22 May 2012 | International Solidarity Movement, West Bank
Monday the 21 of May is the third day in a row of Israeli military exercises in and around the small Palestinian village of Khirbet Atwayel outside Nablus. These exercises prevent the farmers from working on their lands and force the villagers to sleep under the sound of heavy shelling with the constant presence of soldiers.
Khirbet Atweyel is a village located on the slopes West of the Jordan valley. The 18 families that reside there are almost exclusively farmers and have been victims to the actions of the Israeli Occupation Forces (IOF) for a long time.

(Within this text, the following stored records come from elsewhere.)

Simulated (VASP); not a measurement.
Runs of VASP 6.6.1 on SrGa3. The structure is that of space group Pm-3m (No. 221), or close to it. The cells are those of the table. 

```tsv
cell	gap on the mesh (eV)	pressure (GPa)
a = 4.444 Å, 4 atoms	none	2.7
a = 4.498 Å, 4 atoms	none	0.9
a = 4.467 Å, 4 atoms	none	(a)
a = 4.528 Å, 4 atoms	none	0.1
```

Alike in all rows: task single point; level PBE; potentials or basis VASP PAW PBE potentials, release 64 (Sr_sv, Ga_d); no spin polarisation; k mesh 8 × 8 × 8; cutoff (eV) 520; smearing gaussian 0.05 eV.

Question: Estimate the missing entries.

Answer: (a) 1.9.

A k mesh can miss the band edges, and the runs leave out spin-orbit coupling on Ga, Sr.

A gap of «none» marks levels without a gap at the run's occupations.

Every month, Israeli soldiers arrive, erect tents, and stay for a few days while they receive various kinds of military training. These include the shooting of live rounds, rocket missiles, and other heavy artillery. During these days, the farmers are denied entry to their own lands and can only stand aside and watch while soldiers drive their jeeps and other vehicles over the fields.
Volunteers with the International Solidarity Movement (ISM), together with members of the municipality of the nearby town of Aqraba, approached the village on Monday, May 21.
“As usual, the soldiers stop their activities when they see internationals in the village. Only ten minutes ago they were shooting rockets on the hills a couple of hundred meters from the town’s houses,” Basem, the mayor of Khirbet Atwayel says.
Later, whilst two ISM activists attempted to approach the field in order to better photograph the military tents, Israeli soldiers opened fire nearby. The activists were forced to turn around and flee the way they came. A rocket was fired on an adjacent hill, creating an ear piercing bang.
“These rockets are the kind of weapons they usually shoot at night. If you come here between 10-11 p.m. you will find they shoot dozens, making it impossible to sleep,” Basem says.
The military training, however, is only one of many aspects of oppression that the people of Khirbet Atwayel suffer on a daily basis. Like many other villages in the Jordan valley, Khirbet Atwayel is in Area C. It is under full Israeli civil and military control. One result is that the villagers are not allowed to have wells or water cisterns. Instead, they are forced to buy water from Aqraba and transport it in tanks to their houses. This makes the basic necessity of water enormously expensive. Irrigation of crops has become impossible and farmers are left to hope that the winter will bring enough rain.
When asked for his thoughts about the future of his village, Basem replied, “the occupiers are obviously trying to get rid of us, but we were born in this village and this land has been within our families for generations. We will never leave and give up what is rightfully ours.”
Alex is a volunteer with the International Solidarity Movement (name has been changed).